Disjoint sets

Two sets are said to be almost disjoint sets if their intersection is small in some sense. For instance, two infinite sets whose intersection is a finite set may be said to be almost disjoint.[3]

In topology, there are various notions of separated sets with more strict conditions than disjointness. For instance, two sets may be considered to be separated when they have disjoint closures or disjoint neighborhoods. Similarly, in a metric space, positively separated sets are sets separated by a nonzero distance.[4]

Disjointness of two sets, or of a family of sets, may be expressed in terms of intersections of pairs of them.

A Helly family is a system of sets within which the only subfamilies with empty intersections are the ones that are pairwise disjoint. For instance, the closed intervals of the real numbers form a Helly family: if a family of closed intervals has an empty intersection and is minimal (i.e. no subfamily of the family has an empty intersection), it must be pairwise disjoint.[7]

A partition of a set X is any collection of mutually disjoint non-empty sets whose union is X.[8] Every partition can equivalently be described by an equivalence relation, a binary relation that describes whether two elements belong to the same set in the partition.[8] Disjoint-set data structures[9] and partition refinement[10] are two techniques in computer science for efficiently maintaining partitions of a set subject to, respectively, union operations that merge two sets or refinement operations that split one set into two.
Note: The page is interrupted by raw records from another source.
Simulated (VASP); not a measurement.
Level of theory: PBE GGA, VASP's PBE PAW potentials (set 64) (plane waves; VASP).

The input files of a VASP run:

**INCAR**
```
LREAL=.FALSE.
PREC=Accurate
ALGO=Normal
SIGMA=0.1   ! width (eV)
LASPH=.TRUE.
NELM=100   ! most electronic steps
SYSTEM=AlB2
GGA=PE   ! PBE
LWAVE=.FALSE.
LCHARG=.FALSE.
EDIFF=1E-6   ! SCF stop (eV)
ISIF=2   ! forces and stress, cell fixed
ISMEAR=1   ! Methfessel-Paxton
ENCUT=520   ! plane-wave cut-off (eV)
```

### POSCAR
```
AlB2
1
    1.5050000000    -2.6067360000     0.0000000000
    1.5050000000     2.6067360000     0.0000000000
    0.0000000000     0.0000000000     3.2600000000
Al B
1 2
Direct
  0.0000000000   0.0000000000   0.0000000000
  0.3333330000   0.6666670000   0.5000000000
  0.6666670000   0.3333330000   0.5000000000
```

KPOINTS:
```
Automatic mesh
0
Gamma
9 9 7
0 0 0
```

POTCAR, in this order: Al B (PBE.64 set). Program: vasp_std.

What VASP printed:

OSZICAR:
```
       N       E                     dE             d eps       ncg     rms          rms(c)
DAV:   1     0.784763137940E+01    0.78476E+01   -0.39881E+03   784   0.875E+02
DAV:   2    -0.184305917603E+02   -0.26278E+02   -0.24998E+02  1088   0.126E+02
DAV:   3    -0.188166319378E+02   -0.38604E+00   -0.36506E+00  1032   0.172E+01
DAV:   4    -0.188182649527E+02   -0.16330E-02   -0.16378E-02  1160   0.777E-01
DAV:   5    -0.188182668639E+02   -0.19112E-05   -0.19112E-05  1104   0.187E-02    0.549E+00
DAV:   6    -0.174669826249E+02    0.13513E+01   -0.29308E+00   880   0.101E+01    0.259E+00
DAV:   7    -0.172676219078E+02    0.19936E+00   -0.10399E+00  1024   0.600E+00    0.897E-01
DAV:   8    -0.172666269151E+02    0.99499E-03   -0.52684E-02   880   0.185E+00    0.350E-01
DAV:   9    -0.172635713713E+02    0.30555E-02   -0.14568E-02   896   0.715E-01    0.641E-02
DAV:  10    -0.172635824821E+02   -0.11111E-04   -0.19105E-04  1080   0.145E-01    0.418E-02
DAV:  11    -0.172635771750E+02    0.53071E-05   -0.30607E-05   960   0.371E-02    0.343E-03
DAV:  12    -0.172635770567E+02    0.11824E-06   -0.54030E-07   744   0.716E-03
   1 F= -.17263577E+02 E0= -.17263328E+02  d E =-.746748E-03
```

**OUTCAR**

A disjoint union may mean one of two things. Most simply, it may mean the union of sets that are disjoint.[11] But if two or more sets are not already disjoint, their disjoint union may be formed by modifying the sets to make them disjoint before forming the union of the modified sets.[12] For instance two sets may be made disjoint by replacing each element by an ordered pair of the element and a binary value indicating whether it belongs to the first or second set.[13] For families of more than two sets, one may similarly replace each element by an ordered pair of the element and the index of the set that contains it.[14]